Route 66 crosses 3,940 km of the continental USA, stretching from California to Illinois, and for one ambitious startup, this famous road is an ideal source of clean energy.
Based in Idaho, Solar Roadways was founded in 2006 by husband and wife team Julie and Scott Brusaw, who have spent more than a decade working on technology that replaces traditional carriageway surfaces with solar panels.
Their project involves paving a section of the highway, once dubbed ‘the main street of America’, with these large, thick hexagon-shaped installations, built to hold up under all weather, and strong enough to handle a load capacity of 110,000 kg.
Amongst the solar panels’ innovative features is their capability to heat a road to keep its surface free of ice and snow.
The location for the initiative is near the Route 66 Welcome Centre in Conway, Missouri and the project is supported by the state’s Department of Transportation.
Solar Roadways believe their technology is sturdy, durable, efficient, and they foresee the application as a smart grid (an electricity supply network that can sensor usage and respond to needs as required).
Built to last an estimated 20 years, the panels are intended to duplicate the performance characteristics of highway asphalt, concerning being able to maintain traction for any number of vehicles and sustain high-impact incidence.
Prototype panels have the texture to stop a vehicle travelling at 129 kms an hour on a wet surface within an acceptable distance. Unlike asphalt or bitumen, the panels do not soften under high temperature.

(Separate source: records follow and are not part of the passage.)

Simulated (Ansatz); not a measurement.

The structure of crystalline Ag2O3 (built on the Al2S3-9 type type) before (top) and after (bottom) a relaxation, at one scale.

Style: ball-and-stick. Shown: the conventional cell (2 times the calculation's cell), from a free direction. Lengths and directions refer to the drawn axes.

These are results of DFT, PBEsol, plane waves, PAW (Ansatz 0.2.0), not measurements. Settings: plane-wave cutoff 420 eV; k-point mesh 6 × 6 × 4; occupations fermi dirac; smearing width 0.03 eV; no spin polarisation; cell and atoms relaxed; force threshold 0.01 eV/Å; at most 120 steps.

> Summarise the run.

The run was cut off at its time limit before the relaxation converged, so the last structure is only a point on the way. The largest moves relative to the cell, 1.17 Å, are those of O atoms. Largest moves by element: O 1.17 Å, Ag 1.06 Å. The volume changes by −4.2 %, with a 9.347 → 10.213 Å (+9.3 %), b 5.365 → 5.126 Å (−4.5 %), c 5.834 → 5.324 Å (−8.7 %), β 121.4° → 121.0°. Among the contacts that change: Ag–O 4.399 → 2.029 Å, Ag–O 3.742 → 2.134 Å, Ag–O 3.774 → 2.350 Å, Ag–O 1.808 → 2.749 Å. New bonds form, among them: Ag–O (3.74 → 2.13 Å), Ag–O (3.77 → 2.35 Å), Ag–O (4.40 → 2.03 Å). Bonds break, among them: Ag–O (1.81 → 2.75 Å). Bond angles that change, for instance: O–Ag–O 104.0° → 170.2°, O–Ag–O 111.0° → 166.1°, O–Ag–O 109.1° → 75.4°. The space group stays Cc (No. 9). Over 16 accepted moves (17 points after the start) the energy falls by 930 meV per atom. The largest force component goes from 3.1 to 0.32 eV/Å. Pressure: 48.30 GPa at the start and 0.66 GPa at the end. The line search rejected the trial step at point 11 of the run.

The Brusaws are convinced that Solar Roadways is the ideal solution to the energy needs of the USA. If rolled out across the country in all possible configurations from roads to exterior parking lots, they believe that the panels would create 13,385 billion kWh of electricity – far more than the country uses in a year.
Estimates of how much energy a single panel generates is contingent on a number of factors including the season of the year, actual geographic location, and microclimatic factors.
The stakeholders hope to realise funding of the project with a combination of government grants and crowdsourcing.
The technology, which has been criticised as expensive and a poor performer compared to other solar technologies, has a brief but notable recent history.
In 2014, a 70 metre ‘solar’ bike path became operable in The Netherlands and reports indicate that it has successfully generated 3,000 kWh in six months.
In February, the French government announced a plan to power street lighting for a township 5,000 using solar panel paving technology laid out over 1 km of road.
This would be the pilot project that would ultimately see 1,000 km of the country’s roads using the technology over the next five years.